ROCHESTER — Leaders of a local food pantry are asking for the public’s help in finding a new home after financial issues and unsuccessful negotiations led their current landlord to serve them with an order to vacate.
Revolution Food Pantry must move out of Revolution Church by Feb. 4, according to the notice posted on the pantry’s door on Saturday. Due to the pantry’s limited budget, pantry director Betty Eaton said they’re growing increasingly desperate.
“Right now we're just in a sheer panic about where we're going to go,” Eaton said, adding her twice-a-week pantry served 802 families and a total of 2,415 people last year from the 87 Lowell St. church’s basement. “We have all these families. We don’t want to let them down.”
Revolution Church founded Revolution Food Pantry roughly 14 years ago. The pantry later broke off into its own entity several years ago to become a registered nonprofit so it could pursue grants and other funding, according to pantry and church officials.

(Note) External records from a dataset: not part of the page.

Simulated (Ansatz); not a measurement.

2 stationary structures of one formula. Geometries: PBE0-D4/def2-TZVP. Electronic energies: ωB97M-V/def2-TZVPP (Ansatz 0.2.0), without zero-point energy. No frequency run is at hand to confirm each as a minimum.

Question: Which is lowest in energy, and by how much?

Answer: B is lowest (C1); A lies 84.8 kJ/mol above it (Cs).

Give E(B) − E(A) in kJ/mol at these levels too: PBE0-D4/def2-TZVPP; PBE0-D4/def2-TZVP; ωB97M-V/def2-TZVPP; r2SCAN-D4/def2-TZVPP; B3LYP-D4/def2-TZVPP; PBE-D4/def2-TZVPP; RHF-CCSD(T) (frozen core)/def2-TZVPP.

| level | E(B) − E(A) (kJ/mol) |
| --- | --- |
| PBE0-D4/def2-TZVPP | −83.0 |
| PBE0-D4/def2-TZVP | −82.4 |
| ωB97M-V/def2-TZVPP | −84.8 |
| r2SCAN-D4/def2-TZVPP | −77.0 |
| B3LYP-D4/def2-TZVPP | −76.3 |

Officials said the developments involving the pantry’s use of the church started last June when church leaders asked the pantry to begin paying 10 percent of its revenue as rent in order to help offset the utilities and other expenses incurred by the pantry’s operations.
Pastor Clif McKinley said that request was made because the nondenominational church suffered significant drops in church patronage, and therefore its primary income, in 2018.
“On the business side of it, we literally just do not have a choice,” said McKinley.
After the pantry paid rent as part of a six-month lease, both sides say negotiations failed in December after new proposed agreements called for higher rent or reduced pantry operations and other changes.
Eaton said the pantry can’t afford to pay more because its revenue is driven by donations and therefore not guaranteed.
She said they also can’t afford to cut down their operations — they’re open on Mondays from 9:30 to 11:30 a.m. and Thursdays from 4:30 to 6:30 p.m. — because the demand for assistance has sharply increased from 363 families in 2016 to 603 in 2017 and 802 in 2018.
Part of that is attributed the rise in homelessness throughout the region. Eaton said Revolution Food Pantry doesn’t require individuals to prove their residency to obtain food, unlike other pantries and meal providers. She said that has led to more referrals to the pantry, in addition to bringing in more donations from entities that assist local homeless populations.
On the church’s side, McKinley said they determined they could no longer afford to cover the majority of the pantry’s bills because the church had to make some painful cuts in order to end 2018 “barely in the black.”
Those cuts included slashing McKinley’s salary by 80 percent, according to the pastor.
“We’ve literally cut everywhere we can cut,” he said. “We don’t have a whole lot of options.”
McKinley said it’s put the church in a challenging position because he said everyone there fully believes in the nonjudgmental, multifaceted assistance the pantry provides on top of providing a selection of fresh and healthy food.
“They give a great service to the community,” he said. “They treat people with dignity and respect, and they give generously.”
Like McKinley, Eaton said she doesn’t wish to paint the other side in a bad light. Instead, her focus now is finding a new location because both sides say it’s clear they won’t be able to come to terms.
Eaton said she’s been in conversation with a few organizations, included the Integrated Delivery Network. She said any potential partnerships were too preliminary to disclose.
“We will bloom wherever we’re planted,” said Eaton. “Hopefully, we can get a space where we can stay permanently, but I imagine we’ll probably get a temporary space to carry us through the winter.”
Eaton would love to use the opportunity to find a space in which they could open an additional day a week. She said they'd also love to start serving breakfast on Monday mornings because the area’s soup kitchens don’t serve breakfast.
Eaton, her husband and members of the pantry's volunteer board have been busy packing the pantry's food, winter clothing and various operational items over the past week.
Sheila Grandmaison, one of the pantry's board members who helped pack Wednesday after getting the pantry ready for its Thursday operations, said it has been a difficult process.
"Sometimes I feel pretty down and out," said Grandmaison, who used to receive assistance at the pantry. "This is the only place some people have to come."
When asked whether the church's financial struggles could mean it is in danger of closing, McKinley said, "We'll hang on and keep doing what we're doing as long as people show up and we can afford to keep the lights on."
When asked if the church was reaching out to the public for help or new members, McKinley said it's the church's responsibility to take care of its operations and to provide for the community, not for the general, non-patron public to provide for the church.
"It would be silly to go to the community to fund us," he said, outlining the church's goal as spreading the gospel and providing spiritual guidance to area residents.